On one hand, this tells me I should break my man-fast damn soon and get out there and start aggressively bidding, 'cause the pickings are only going to get leaner.

But on the other hand, in Gimein's own words: Game theory deals with how best to win the prize, but it works only when you can decide what's worth winning.

So maybe there's another element at play here. Maybe my "strong bidder" friends who have been happily married for years share an additional trait - an ability to see through their plentiful potential options to recognize a prize worth winning when he's standing right before them, flaws and all.

Friday, May 2, 2008

Going Potty

I have soil embedded beneath my fingernails.
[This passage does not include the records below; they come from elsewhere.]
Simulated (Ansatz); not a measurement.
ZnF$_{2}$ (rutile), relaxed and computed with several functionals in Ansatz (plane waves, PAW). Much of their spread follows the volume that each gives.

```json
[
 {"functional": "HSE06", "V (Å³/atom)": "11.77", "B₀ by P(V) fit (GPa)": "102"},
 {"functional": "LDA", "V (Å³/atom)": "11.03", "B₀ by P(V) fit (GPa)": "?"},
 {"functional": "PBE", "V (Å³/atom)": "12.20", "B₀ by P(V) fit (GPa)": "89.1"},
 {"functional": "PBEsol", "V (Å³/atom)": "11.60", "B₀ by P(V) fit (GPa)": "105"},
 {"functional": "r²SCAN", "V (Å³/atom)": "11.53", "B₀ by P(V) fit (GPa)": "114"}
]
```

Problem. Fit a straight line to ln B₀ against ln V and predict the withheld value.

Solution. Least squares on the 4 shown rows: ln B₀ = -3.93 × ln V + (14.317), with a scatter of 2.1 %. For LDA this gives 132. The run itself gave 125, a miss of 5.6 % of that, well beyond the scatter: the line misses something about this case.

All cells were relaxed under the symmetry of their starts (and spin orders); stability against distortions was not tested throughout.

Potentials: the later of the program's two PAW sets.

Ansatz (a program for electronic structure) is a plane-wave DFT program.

I received my 2-3 year old Dwarf Meyer Lemon tree, my mini herb garden kit (cilantro, parsley and chives) and assorted pots and potting soil.

The lemon tree came in a narrow box which was disturbing in its narrowness, but when I opened it up, out emerged a lovely little tree. It arrived unpotted, with the bare root ball packed in moist wood shavings which I have duly mixed in with the potting soil. I purchased it from Four Winds Growers in CA. According to my google research, they have excellent customer service. So I put it to the test by sending them inane emails like: "So, I probably shouldn't ash my cigarette into it?" To which they replied, "Depending on the level of ash (if you do it once or twice accidentally), it probably won't hurt. But as a general rule, no, you probably shouldn't." This has earned them my undying loyalty.

I have placed my African Violet plant next to it. I am hoping the African Violet can provide some reassurance that life is indeed possible under my care.

I imagine their conversation to go something like this:

Myer Lemon Tree: Is she for real?
African Violet: It's really not so bad. She grows on you.
Myer Lemon Tree: I don't know... this just doesn't seem right.
African Violet: Dude, I get it. But look at it this way, I'm still alive. Check out my flowers.

Thursday, May 1, 2008

Let's Talk About Sex, Baby

Is it possible to talk about sex when you don't remember it?

Sort of.

AM was in town last night so we met for wine and paninis at my favorite wine bar in NYC (Bar Veloce in Chelsea, in case anyone is interested).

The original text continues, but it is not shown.